Three examples of L'etat c'est moi/Not invented here/Executive authority (in DC local government)
1. Legality of chickens. Over the weekend there was a story, "Do you raise chickens in D. C.? Their days may be numbered," in the Washington Post about how successfully bested the city in a lawsuit concerning the legality of chickens, not via building regulations and zoning, but the definition of animals within the city's public health laws.
Even though the city talks a good game about urban agriculture, it hasn't moved forward legalizing poultry, although many other (more) innovative cities and counties have already done so, such as Seattle and Salt Lake City (""An update on Block Supported (Poultry) Agriculture").
The original proposal for allowing poultry in some of the discussions in the Zoning Rewrite were so strict that they likely eliminated eligibility from more than 98% of DC residential properties. (50 feet setback from each lot line--meaning a property would have to be about 110 feet wide and maybe the same distance in length.) That being said having some limitations is reasonable, but DC has never proposed reasonable limitations.
Rather than taking the opportunity to correct lack of vision, Mayor Bowser has put language in the FY2018 Budget legislation explicitly and directly changing the definitions in the public health law to ban the practice.
There is a petition organized by the successful plaintiffs, aiming to influence City Council to extract that language from the budget bill.
-- DC City Council: Lay off the hens; support backyard chickens in DC
2. There has been coverage of the battle between the Executive Branch and the Legislative Branch over how to deal with four nuisance/disinvested properties in the Anacostia neighborhood ("Four Anacostia houses are at heart of an affordable housing struggle," Washington Business Journal; "DHCD Refuses to Comment on Derelict D.C.-Owned Anacostia Houses," Washington City Paper). The properties have continued to decline and languish while under the control of the city's Department of Housing and Community.
Neighborhood residents convinced the City Council to transfer the properties to the housing rehabilitation program of the nonprofit L'Enfant Trust, which has restored a couple of houses in the neighborhood.
Instead of going along with the legislation, the Executive Branch has ignored the law passed transferring the properties, and separately is marketing the properties for sale.
3. The nonprofit National Mall Coalition has been floating a concept for a number of years to build a parking structure/stormwater capture facility under the National Mall. The revenue from parking would pay for the facility. Granted the National Park Service, which controls the land, isn't too keen on the idea. But the NMC has offered to pay $100,000 for a feasibility study by the Army Corps of Engineers, which is willing to do the preliminary study. But the request, even if paid for by a nonprofit or private sector initiative, has to come from a local government.
DC's Executive Branch is not willing to put forth such a request, so NMC is trying to get City Council to pass legislation authorizing the study.
I have some reservations, not about the initiative, but about there needing to be more "visitor management planning" wrapped around the proposal ("A National Mall-focused heritage (replica) streetcar service to serve visitors is a way bigger idea than a parking garage under the Mall"). To their credit, NMC added my recommendation of a visitors center to their original concept.

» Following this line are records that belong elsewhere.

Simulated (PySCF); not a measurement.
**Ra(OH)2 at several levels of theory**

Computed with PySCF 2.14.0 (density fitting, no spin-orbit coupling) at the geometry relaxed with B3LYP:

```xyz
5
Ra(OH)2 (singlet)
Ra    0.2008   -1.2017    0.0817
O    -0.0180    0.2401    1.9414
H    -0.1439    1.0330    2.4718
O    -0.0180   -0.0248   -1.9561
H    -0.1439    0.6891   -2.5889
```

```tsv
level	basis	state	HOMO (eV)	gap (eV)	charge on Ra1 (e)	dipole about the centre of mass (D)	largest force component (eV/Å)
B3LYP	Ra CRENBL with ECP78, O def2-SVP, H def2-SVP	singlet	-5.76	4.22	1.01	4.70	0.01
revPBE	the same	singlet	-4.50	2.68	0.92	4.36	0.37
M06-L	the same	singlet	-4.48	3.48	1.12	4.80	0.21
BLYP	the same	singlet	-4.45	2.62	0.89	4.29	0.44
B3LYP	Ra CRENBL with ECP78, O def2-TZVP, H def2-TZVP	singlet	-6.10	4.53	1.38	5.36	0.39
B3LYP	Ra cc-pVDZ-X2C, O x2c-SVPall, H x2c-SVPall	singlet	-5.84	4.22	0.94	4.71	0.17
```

Still, what's "the harm" in a study, especially because it is in response to stormwater-related floods that caused millions of dollars of damage in 2006 ("With National Treasures At Risk, D.C. Fights Against Flooding," NPR) and maintaining the economic viability of the central business district ought to be a key element of the city's economic development and risk management policies.
What each of these examples share is that the initiative for action did not come from the Executive Branch, which seems to believe that only it knows what's best for the rest of us.
It's not a good way to behave or model behavior and it is definitely counter to language in Mayor Bowser's inauguration speech:
I will encourage creativity, risk-taking and innovation. It is my pledge to take sometimes the road less protected, to see jobs and opportunities when others see only the costs, and to praise my staff when they get it right and be the one to tell you if we get it wrong.
Now you know this, I’m not a “pie in the sky” politician. I believe in making both bold and pragmatic plans and executing them every day. At the end of every day, week or quarter—our team will have to show results. Not just during election season, but for the four full years.